“Everyone’s got a very strong opinion about Godzilla and what it should be," director Gareth Edwards told Empire earlier this year. And it seems that plenty of people are being given the opportunity to have their say: the news this morning is that Legendary's take on the atomic Japanese titan has just gained yet another writer{
Max Borenstein is the latest incumbent at the writing desk, and like his predecessor David Goyer (Batman Begins, The Dark Knight), he's got plenty of history with Legendary, having worked on the screenplays for the gestating Jimi Hendrix biopic, and The Seventh Son, the adaptation of Joseph Delaney's The Spook's Apprentice. There's also Art Of The Steal, which Warners are developing with Zac Efron.
The first writer we knew about, following the splash of early publicity announcing Legendary's scoring the Godzilla rights from Toho, was David Callaham, who wrote The Expendables and Doom. There were then reports of rewrites by Edwards himself when the Monsters director came aboard; presumably those will be ongoing, since he remains top dog. Goyer then arrived over the summer, but after a few months of musing it appears that all concerned still believe there's work to be done.
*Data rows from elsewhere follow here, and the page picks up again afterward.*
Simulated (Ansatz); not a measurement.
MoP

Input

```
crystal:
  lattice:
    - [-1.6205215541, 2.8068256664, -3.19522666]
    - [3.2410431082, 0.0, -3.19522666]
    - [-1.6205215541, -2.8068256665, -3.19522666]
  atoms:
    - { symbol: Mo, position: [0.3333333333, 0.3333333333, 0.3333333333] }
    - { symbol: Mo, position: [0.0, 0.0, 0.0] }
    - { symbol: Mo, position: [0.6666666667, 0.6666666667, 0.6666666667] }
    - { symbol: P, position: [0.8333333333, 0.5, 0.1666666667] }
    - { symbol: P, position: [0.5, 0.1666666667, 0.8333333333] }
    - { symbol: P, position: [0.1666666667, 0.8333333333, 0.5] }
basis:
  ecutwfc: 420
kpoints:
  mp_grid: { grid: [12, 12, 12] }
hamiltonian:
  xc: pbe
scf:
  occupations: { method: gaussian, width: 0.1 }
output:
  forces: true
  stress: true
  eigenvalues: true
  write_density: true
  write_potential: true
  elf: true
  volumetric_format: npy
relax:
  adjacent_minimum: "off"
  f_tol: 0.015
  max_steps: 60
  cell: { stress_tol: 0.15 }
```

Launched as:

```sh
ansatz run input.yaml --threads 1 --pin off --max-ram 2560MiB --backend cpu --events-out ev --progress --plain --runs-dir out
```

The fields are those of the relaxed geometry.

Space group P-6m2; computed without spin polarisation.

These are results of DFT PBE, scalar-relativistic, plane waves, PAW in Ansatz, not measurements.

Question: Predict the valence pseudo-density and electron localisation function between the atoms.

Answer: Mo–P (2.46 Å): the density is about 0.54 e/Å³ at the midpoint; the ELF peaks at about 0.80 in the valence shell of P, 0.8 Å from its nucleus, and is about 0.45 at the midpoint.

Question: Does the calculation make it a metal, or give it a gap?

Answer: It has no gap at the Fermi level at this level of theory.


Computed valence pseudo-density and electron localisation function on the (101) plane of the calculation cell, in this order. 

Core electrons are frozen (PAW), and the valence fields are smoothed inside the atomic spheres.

The project remains wrapped in secrecy, so there's still no real indication of what shape this new Godzilla will take, aside from Legendary's oft-repeated promise that they want to go the Batman route of updating but remaining true to the character's roots. Producer Brian Rogers also teased other monsters from the Godzilla pantheon last year.
But that initially-promised summer 2012 release date is now pretty definitively out. We're choosing to believe that Legendary and Edwards are trading momentum for quality: keen to get their Godzilla absolutely right, in the wake of Roland Emmerich's unloved 1998 version.